Thursday, 23 February 2017
Brexit: a political class asleep at the wheel
What passes for political debate in the UK is largely shrill, shallow and prone to distraction by trivialities. Politics has become part of the entertainment sphere. What's interesting is how Brexit really does separate the wheat from the chaff.
What we find is that Brexit has opened up a massive can of worms where all manner of issues are suddenly up for debate again. Amazingly though, the debate has fallen silent. Very often I use the Brexit hashtag on Twitter to take the temperature of the debate. In most respects people have moved on. It is no longer interesting to them and that which is left is a sorry bunch of delusional remainers bleating away to themselves along with the usual die hard leavers publishing their risible wares. Nowhere do we see anything approaching a serious debate.

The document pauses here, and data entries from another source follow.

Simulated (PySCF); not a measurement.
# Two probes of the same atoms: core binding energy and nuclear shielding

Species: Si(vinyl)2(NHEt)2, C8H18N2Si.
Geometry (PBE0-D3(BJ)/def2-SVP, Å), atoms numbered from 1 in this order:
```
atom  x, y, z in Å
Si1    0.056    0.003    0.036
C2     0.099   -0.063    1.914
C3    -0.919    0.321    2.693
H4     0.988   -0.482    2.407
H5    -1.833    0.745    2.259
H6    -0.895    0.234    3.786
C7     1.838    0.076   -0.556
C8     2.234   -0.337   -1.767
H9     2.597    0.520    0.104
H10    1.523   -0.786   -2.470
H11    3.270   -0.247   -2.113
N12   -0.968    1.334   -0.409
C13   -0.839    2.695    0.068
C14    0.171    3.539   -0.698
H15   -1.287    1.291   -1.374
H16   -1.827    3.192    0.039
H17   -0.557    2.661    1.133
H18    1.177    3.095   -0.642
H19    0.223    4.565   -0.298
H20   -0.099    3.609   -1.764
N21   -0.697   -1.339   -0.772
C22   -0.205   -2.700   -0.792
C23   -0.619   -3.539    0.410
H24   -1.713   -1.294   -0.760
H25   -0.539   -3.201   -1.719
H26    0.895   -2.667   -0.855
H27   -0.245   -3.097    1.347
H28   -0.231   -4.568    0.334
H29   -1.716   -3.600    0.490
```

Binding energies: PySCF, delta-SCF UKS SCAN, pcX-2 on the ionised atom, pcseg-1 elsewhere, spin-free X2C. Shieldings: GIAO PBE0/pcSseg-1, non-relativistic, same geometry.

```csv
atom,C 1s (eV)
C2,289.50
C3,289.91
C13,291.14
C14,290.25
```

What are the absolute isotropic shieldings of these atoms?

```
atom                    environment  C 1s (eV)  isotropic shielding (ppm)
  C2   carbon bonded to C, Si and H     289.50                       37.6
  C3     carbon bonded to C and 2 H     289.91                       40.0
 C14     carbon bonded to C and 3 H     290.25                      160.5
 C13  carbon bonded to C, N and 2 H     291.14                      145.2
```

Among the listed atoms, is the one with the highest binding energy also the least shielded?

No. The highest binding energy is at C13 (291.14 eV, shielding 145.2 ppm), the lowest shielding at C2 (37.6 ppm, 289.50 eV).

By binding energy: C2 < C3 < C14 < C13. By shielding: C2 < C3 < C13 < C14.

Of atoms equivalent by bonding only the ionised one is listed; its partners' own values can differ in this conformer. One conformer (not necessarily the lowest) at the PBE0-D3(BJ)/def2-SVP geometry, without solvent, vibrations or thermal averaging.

It seems that only the farming sector has a sense of urgency about it. Following confirmation that the UK would be leaving Euratom, we had a couple of days worth of protest from the nuclear industry and then the issue fell silent. Fishing could well be thrown into complete disarray yet the issue barely registers. Save for the occasional worthwhile contribution in the darker corners of The Guardian, there is little in the legacy media taking on the issues.
As much as the media is not interested, like our politicians, they simply wouldn't know where to start. Each are producing little more than partisan clickbait chasing ever shrinking audiences and somehow journalism has fallen through the cracks.
One gets a sense though that Brexit fever is only on ice. The public are thoroughly bored of Brexit already. Most of what we see in the public domain is largely a rehash of the referendum arguments. There is little to engage in. That which is going on in Westminster is of little value save for the odd sporadic side debate about the usefulness of the House of Lords. But again, such is a distraction. We are not seeing any kind of quality engagement.
In this we should not mistake the various recitals of technobabble as engagement. Much of the new terminology falling into media use is only half understood and is used as a figleaf to disguise their own lack of understanding.
It is for this reason I expect Brexit will be far more shambolic than anyone really anticipates. For sure the government hasn't got a clear idea of what to do but then who is to stop them, and who is providing any alternative ideas? Certainly not the think tanks. The left have nothing useful to offer since they have never taken an interest in the EU and they don't understand it - and the right have only dismal free trade mantras which take no account of developments beyond the confines of the EU.
It won't be until the shit hits the fan do we see any real space race in ideas. By then it will be far too late. The politico-media class will have failed utterly to make its mark on the debate and the people will be left to clear up the mess. Then we really will have a serious debate.
Collectively we are about to find out just how little we know about that which we have become entangled in. The invisible government that most of us take for granted will be back on the agenda. We will be back to those questions of who is running it and how. Perhaps then the purpose of Brexit will become more apparent.
As much as the politicians don't have a clue about Brexit, the people have only a slender comprehension of how deep the rabbit hole goes. Governance has become technical administration and we have gone into a collective slumber while putting it on autopilot. This very much is a kick in the complacency.
Just recently a theme among the remainers has been that we have been sovereign all along - yet at the same time they gleefully tell us that there will be much that we cannot "take back control" over. They can't have it both ways. Perhaps Brexit will be learning experience that proves us Brexiteers right. Too much was silently handed over without our knowledge or consent - putting all of our eggs in one basket.
For all that I have a dislike of Brexiteers for their refusal to admit that there are complexities, the remainers are possibly worse in that they acknowledge that there are complexities - but would rather not tackle them because life with the responsibility of participation is just too much hassle. In that regard the EU has become their comfort blanket.
If the price of freedom is eternal vigilance then it is high time these people were dragged back into politics whether they like it or not. If Brexit proves anything at all it is that for the last forty years our politicians and our media have been asleep at the wheel. Trainwreck Brexit is ultimately the price of their failure.